"Jesus' Authority over the Sabbath"- Matt. 12:1-14
Identity in Christ - I believe I am significant because of my position as a child of God.
John 1:12- Yet to all who received him, to those who believed in his name, he gave the right to become children of God–
Scripture: Matthew 12:1-14
At that time Jesus went through the grainfields on the Sabbath. His disciples were hungry, and they began to pluck heads of grain and to eat. 2 But when the Pharisees saw it, they said to him, “Look, your disciples are doing what is not lawful to do on the Sabbath.” 3 He said to them, “Have you not read what David did when he was hungry, and those who were with him: 4 how he entered the house of God and ate the bread of the Presence, which it was not lawful for him to eat nor for those who were with him, but only for the priests? 5 Or have you not read in the Law how on the Sabbath the priests in the temple profane the Sabbath and are guiltless? 6 I tell you, something greater than the temple is here. 7 And if you had known what this means, ‘I desire mercy, and not sacrifice,’ you would not have condemned the guiltless. 8 For the Son of Man is lord of the Sabbath.” 9 He went on from there and entered their synagogue. 10 And a man was there with a withered hand. And they asked him, “Is it lawful to heal on the Sabbath?”—so that they might accuse him. 11 He said to them, “Which one of you who has a sheep, if it falls into a pit on the Sabbath, will not take hold of it and lift it out? 12 Of how much more value is a man than a sheep! So it is lawful to do good on the Sabbath.” 13 Then he said to the man, “Stretch out your hand.” And the man stretched it out, and it was restored, healthy like the other. 14 But the Pharisees went out and conspired against him, how to destroy him.
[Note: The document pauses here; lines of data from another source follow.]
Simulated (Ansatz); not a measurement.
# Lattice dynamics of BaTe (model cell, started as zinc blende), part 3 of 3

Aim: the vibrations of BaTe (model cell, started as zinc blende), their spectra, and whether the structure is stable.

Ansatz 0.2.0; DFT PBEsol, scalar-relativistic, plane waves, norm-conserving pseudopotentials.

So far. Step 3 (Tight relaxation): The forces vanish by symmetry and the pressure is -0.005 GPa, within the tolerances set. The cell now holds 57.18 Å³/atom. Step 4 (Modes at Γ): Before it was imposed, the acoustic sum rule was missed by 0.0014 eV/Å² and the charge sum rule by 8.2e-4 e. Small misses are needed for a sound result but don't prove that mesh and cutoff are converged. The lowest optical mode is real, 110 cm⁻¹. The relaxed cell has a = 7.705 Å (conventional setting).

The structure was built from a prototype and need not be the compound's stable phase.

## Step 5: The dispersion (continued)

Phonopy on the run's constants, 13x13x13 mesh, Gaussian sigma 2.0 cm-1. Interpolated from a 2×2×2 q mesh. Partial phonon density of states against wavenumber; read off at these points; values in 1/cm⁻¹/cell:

Have you ever known someone who was too proud or stubborn to receive a gift from you or someone else? How about someone so set in his ways that he resisted ever attempting something new? Have you ever been surprised or confused over someone’s behavior because it was not what you expected?
These questions reflect some responses to Jesus’ life and ministry. As we have established, Jesus did not come to Israel according to her messianic expectations. He came to radically reshape people’s thinking. Some humbled themselves and rose to the occasion. Others were only superficial in their response, not surviving the long haul. Still others, especially among the Pharisees and religious leaders, resisted so vehemently Jesus once said, “Woe to you, scribes and Pharisees, hypocrites! For you shut up the kingdom of heaven against men; for you neither go in yourselves, nor do you allow those who are entering to go in” (Matt. 23:13). Notice that their resistance not only closed the door for themselves; it also “shut up” the kingdom of heaven to others as well. As teachers of the Old Testament, they should have been opening up the kingdom of God to their disciples.
Message of the Passage:
Like a first-rate novelist or journalist, Matthew introduces an increasing tension in his recounting of the life of Jesus, foreshadowing a deathly show-down to come. Specifically, it is the healing of a man’s withered hand on the Sabbath that prompts the Pharisees to begin counseling together how to destroy Jesus. This, in turn, leads to Christ’s withdrawal to the Sea of Galilee with a great multitude from many places, where He continues to perform miracles and cast out demons. Since even Christ’s own family and friends misunderstand His message and ministry, it is not surprising when Matthew records blasphemous accusations by the scribes and Pharisees.
While winning the debates, Jesus cannot win his opponents. Reluctantly, He realizes that He must take the offensive and settle the issue if He is to get on with His ministry of service to needy, waiting, and responsive people.
This backlash results in the announcement by Jesus of new spiritual ties, or a redefinition of what it means to relate rightly to God. Those who hear and embrace Christ’s message by faith are part of God’s family. All others, no matter how religious or sincere, are excluded from knowing or pleasing God.
Use the following questions to help review the application of God’s Word to our Head (What does God want me to know?), to our Heart (What does God want me to desire/value?), and to our Hands (What does God want me to do?)
Looking back at Andy’s message, is there anything that especially resonated or challenged you?
Jesus referred to the Scriptures when responding to the Pharisees’ accusation that He and His disciples were violating the Sabbath. He compared them to the priests who “profane the Sabbath, and are blameless.” How did the priests profane the Sabbath? (See Numbers 28:9-10.)
Twice Jesus said to the Pharisees, “Have you not read...” How does this emphasize the importance of knowing what the Bible says and how it applies to your life’s circumstances?
What does Jesus say the Son of Man is Lord over? Read Hebrews 4 to discover how true rest is found in Him—how Jesus is the Sabbath that we all seek.
What do you think the Pharisee's response would be to the statement that something greater than the temple is here?
Why do you think Jesus includes in here the quote from Hosea 6:6 that He desired mercy, not sacrifice. If the Pharisees had followed this teaching, what would they not have done?
What value did Jesus put on a person? How did He show that?
If you had to summarize what Matthew teaches in these verses, what would the main points be?
There are probably a number of applications from these verses, here are a few to consider:
1. Commitment to the authority of Christ.
2. Avoidance of legalism. Legalism is not simply keeping laws, but is a self-righteous attitude. Now be careful here, obeying Scripture is not legalism. God demands it. But that is not what we mean here by self-righteous legalism. How would you define the difference?
3. Doing acts of mercy. People should be looking for objects of mercy, not objects to criticize. If they were busy with that, the Church would be a much better place.
And, the guideline here seems to say it would be better to “err” on the side of mercy, not self-righteous legalism.